Banks see record low interest margins
Published: 11 May. 2015, 20:57
The NIM recorded 1.63 percent for the first three months of the year, even lower than 1.72 percent, the previous record in 2009, when the Korean financial industry was hit hard by the global financial crisis.
The NIM hit a record low since its downward path began in 2010, when banks’ loan-deposit margin began to fall, the report said.
Banks’ total first-quarter earnings jumped 61.7 percent from a year earlier due to non-interest incomes, thanks largely to rallying stock prices.
Combined net profit for domestic lenders stood at 2.1 trillion won ($1.9 billion) in the period from January to March, compared to 1.3 trillion won the previous year, data showed.
That improvement came as their non-interest income recorded 1.8 trillion won, more than three times the 500 billion won from a year earlier, the FSS said.
The increase mostly resulted from a rise in securities-related income and gains arising from extraordinary factors such as income tax refunds, the report explained.
However, interest incomes declined 3 percent to 8.3 trillion won year-on-year, marking a second consecutive on-quarter drop amid the lowest-ever interest rate trend.

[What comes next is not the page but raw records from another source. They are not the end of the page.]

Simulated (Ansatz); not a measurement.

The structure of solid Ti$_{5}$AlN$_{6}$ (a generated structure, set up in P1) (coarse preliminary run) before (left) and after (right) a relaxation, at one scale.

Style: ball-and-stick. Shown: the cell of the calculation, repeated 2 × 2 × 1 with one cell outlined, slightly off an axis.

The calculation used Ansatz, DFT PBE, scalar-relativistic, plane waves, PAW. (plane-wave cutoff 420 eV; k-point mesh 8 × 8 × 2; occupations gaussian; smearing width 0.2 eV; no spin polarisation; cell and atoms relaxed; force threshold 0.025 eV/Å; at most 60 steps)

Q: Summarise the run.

The return on assets, another significant measure of banks’ profitability, stood at 0.4 percent in the first quarter, up 0.12 percentage points from a year earlier, the watchdog said.
Non-operating income came to 651.9 billion won, up 280 percent from a year earlier, which mostly resulted from a slight increase in income from equity investments in subsidiaries, as well as one-off gains arising from income tax refunds and from companies’ payments of accumulated interest delayed by lawsuits, it said.